Have you ever missed something you've never had?

Apr 24, 2006 23:08

Because I do, all the time. I miss things like Paris in the winter and being rich and all these things that Ive never experienced. And yet I want them so badly. I yearn for them. And for what reason? So that I can feel better about myself? These are no things to yearn for. They are worthless. I will go to Paris during the winter and I will complain of the cold, the fact that I dont understand anything. The fact that its not home. I will become rich and lament on all that I cant give, all that I cant do.

So whats the bother wishing and wanting and killing myself for things that I havent experienced just because they are out there?

I want to wish and hope for real things.

I mean this isnt a real thing but I miss my grandparents so much tonight. Its not a particularly special night. I dont think I even know what day it is. But I miss them so much that I feel as if I cant breathe. I just sat in the closet for way too long going through old pictures, most of me, that they collected and missing them. Holding them and touching them thinking maybe I will feel them. I am doing so horribly in life and I just cant help but wonder what they think.

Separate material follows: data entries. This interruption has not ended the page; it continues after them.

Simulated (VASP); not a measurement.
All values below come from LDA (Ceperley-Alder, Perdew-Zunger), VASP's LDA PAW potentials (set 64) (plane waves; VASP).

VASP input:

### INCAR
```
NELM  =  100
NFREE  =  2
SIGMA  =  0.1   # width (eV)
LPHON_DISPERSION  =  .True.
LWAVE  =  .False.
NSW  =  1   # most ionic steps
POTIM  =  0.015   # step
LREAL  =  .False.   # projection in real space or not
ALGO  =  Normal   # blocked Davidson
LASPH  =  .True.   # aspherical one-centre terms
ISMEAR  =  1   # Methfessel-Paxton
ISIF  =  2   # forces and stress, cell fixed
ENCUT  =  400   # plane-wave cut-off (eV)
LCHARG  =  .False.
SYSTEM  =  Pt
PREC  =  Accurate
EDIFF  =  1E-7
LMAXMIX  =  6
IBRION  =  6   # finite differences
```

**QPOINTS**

Do you know I wasnt around them when either one of them died? I was in school when my grandmother died and I had just gotten off work and was heading home when papa died. This journal doesnt even chronicle live thoughts about my grandmother because she was dead when I got a computer. She gave it to me.

6 years. Six long years she has been gone and I miss her every day. Every time I think to do something I miss her. My grandfather has been dead for a year. I dont know why I am stating all this again as if i havent done it in this journal before. I want to curl up into a little ball and just die.